So……sporting heroes !
Everyone has one sporting hero. Right ? Some people might have more than one for different reasons. It might be for what they have achieved in their sporting career, what they have supported outside their sport, ie charities, schools, politics, etc. And for some, for their good looks (not a great reason but a reason we cannot ignore after all)! Some heroes are teams, some are individuals, men and women. Now let’s look at mine:
Jesse Owens – track and field Olympic legend by winning four gold medals. The major story of these results is that Jesse Owens was a black man winning gold medals at the 1936 Berlin Olympics, under Nazi Germany. Someone in the crowd wasn’t happy ! Carl Lewis – Another track and field legend. Winner of 9 Olympic gold medals, 8 World Championship gold medals and many more. Mostly remembered for winning 4 gold medals in one Olympic game, at home, 1984 Los Angeles USA. What games ! I was 10 years old back then and I can remember watching Carl Lewis taking over the world like it happened yesterday. Sir Steve Redgrave – British Rower winning 5 gold medals over 6 different Olympic games! With the first medal won in LA 1984 and the last one at the 2000 Sydney games. That’s 16 years at the top level! What an amazing achievement! What a inspiration Sir Redgrave has been. The three above are sporting heroes, not just because of their oustanding sporting achievements but because they have individually written part of the Olympic history that will not be forgotten. I have many more sporting heroes, in different sports at different level, for different reasons, but one important hero of mine is this person below This person was a top national French sprinter back in the early 70s, finishing 3rd at the French Championship and earning a very good time of 10’5s in the 100m in 1970. This person carried on competing at top level athletics for many years, while at the same time, teaching and coaching kids within the sport. I happened to be one of those kids, taking on the sport at an early age, learning and enjoying (sometimes hating!) training and various individual regional and national team competitions. The relationship between coach and myself hasn’t always been easy, we now live at opposite side of the world but still keep in touch. To this day, I always look up to him and think about what he would say when I’m struggling in an event, shouting words of encouragement that would give me a spark of energy. I can still remember the exact words he would use back then, in the olden days, like my kids call them!

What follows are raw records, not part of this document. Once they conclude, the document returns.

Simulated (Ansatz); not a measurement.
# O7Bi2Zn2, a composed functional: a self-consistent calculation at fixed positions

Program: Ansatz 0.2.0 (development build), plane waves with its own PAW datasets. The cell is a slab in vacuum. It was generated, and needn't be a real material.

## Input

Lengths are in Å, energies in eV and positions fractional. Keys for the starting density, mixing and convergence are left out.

Its worth mentioning that this hero of mine completed in his mid 50s, two years in a row, “Le Grand Raid Reunion”. A trail running race covering 164km including just under 10km of climbs !!!! WHAT THE HELL ! This is crazy racing at its best. If any of you readers fancy it, be my guest but don’t ask me to join you! This is the link for the event http://www.grandraid-reunion.com
It’s amazing and interesting how people look up to someone, whether it gives positive or negative results. We almost need that role model feeling in our lives. In sport, role models and heroes are very important to help people push themselves to their limit, to help people learn and get inspired to achieve their goals and dreams and most importantly, to realise that anything is possible!
I am happy to say that my hero is now my coach again.